Managing Efficient Technical and Data Teams
Within any organization, technical teams are unique. They are the engineers, the analysts, the ones who ship code, the ones who build data analyses. They are also the ones who maintain cloud systems and processes. In particular, subsets of these technical teams build strictly internal software.
Need to help your sales team fetch information about a customer before a renewal call without pinging you? Enable your finance team to process refunds programmatically? Expose, dare I say, an API to back an internal application for on-the-floor manufacturing or point-of-sales jobs? This is all in the space of internal tooling. Internal tools are equally as important as external ones. While end users are internal employees, they interact with customers and their decisions could be equally as crucial for the business.
You - the managers of these internal tooling teams - must ensure they satisfy the requirements of your business counterparts quickly and resiliently. Oftentimes, it might feel like you have to choose between these directions - where building “quickly” and “resiliently” cannot be attained together.
Being efficient means finding a way to do both. This article will outline how to lead an efficient technical software or data team that is focused on internal tooling by balancing solving new problems while keeping up with maintaining existing systems.
Caveat: the following may apply to full stack engineering, but is largely focused on the problems technical teams face when building internal tooling.
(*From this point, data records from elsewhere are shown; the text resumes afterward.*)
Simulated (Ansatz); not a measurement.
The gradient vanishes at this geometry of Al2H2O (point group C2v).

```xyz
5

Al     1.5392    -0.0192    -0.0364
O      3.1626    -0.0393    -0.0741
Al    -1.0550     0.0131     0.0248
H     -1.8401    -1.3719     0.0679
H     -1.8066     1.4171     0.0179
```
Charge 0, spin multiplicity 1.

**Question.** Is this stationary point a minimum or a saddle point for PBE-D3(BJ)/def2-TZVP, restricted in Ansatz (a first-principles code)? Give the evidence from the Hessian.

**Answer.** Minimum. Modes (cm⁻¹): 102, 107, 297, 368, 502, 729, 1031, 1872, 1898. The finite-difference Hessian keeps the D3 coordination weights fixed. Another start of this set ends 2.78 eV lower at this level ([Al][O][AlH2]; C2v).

The distribution of engineering work reflects productivity
Before we dive in, we need to discuss how a technical problem and solution even come to be. The first obvious task is to find the right problems to solve - for the sake of argument, assume this is already done by a product manager. Next, once a problem is given to a technical team, the engineer assigned must figure out how to solve this problem. It may involve writing new code, removing old code, purchasing software, or something different altogether (like an architectural, graphic, or configuration change).
In the case of internal tooling, oftentimes the problem must be solved by updating an existing tool or building a new one. This is oftentimes not the case for external software, which has many more constraints, stakeholders, moving parts, and areas of optimization. Moving forward, this article assumes the solution is already identified to involve writing or editing code.
When it comes to coding: we have to start by discussing how engineers spend their time generally when it comes to writing and maintaining solutions put out into the world. The activities are listed from highest value to lowest value - while the last tasks are lowest value, they are still critical and necessary. Efficient teams spend more time on high value tasks and less time on low value work, while maintaining the same level of resiliency.
Where engineering time should go
🟩 Solve net-new problems. This is the most value-driving activity of any software, data, or platform engineer. The more time spent working on net-new problems with new features or dashboards, the more perceived value your team has.
🟩 Improvements to existing problems. While similar to the first bullet, substantially different because some problems do not involve new features, rather incremental improvements to existing systems with dramatic results for the end user. This item, like the first, involves critical thinking and editing code.
🟨 Deploying to production. After building a proof of concept, code needs to be repeatable and automated. This is a required process but often takes for too long - when designed poorly, it can be a monumental task. While an engineer can spend 10 hours writing code, it could take an additional 10+ hours to refactor it, test it, deploy it to the cloud, and make sure it’s resilient. The more time is spent deploying, the longer it takes for your team to deliver value.
🟥 Maintaining existing code. Once code or an application is in production, the business around it might change - and production code has to change with it. For internal tooling teams, this largely has to do with updating business logic. Especially in the data field, you don’t have control over inputs - so pipelines might break unexpectedly. When issues arise, all other work halts.
🟥 Maintaining existing systems. Code runs on infrastructure, which itself has to be maintained. Updates occur, instances go down, and during these times teams go into hyper debugging mode. During this downtime, trust is actively being lost with stakeholders.
Expectations of your team
If you talk to your stakeholders - leaders in product, marketing, sales, and so forth - they would likely summarize engineering time primarily by building net-new features. If that’s not where all the time goes, why is this the case?
There are two misconceptions happening here.
The first: net-new code is the only high value way to solve a problem. This is often not the case. Making code different, more efficient, or removing it altogether can often solve a problem. This is a topic for another post.
The second: solving problems is highest value, and the primary thing business teams expect and see. It is the only quality of the above items that make them outward facing; everything else is under the hood. While a car’s engine is important, as a driver, you only think about it if the car starts smoking or suddenly stops.
Your goal as a manager is to enable your team with the proper tools and frameworks to spend the highest possible percentage of their time solving problems through code without sacrificing resiliency. Why? Because sacrificing resiliency means losing trust with your stakeholders.
Problems that reduce productivity
What takes away from the highest value work? Succinctly, two things: slow development and long debugging times.
For instance, an engineer has already found a solution to a problem, but can’t work on it because a production failure has occurred. Once they’re ready to ship the solution to production, the hoops to jump through are counted in dozens. This is highly inefficient.
Let’s break that down.
Caveat: this section, again, operates under the premise a solution is found and ready for implementation. There’s plenty of time engineers spend figuring out what the solution should be, which deserves its own article on how to manage that challenge.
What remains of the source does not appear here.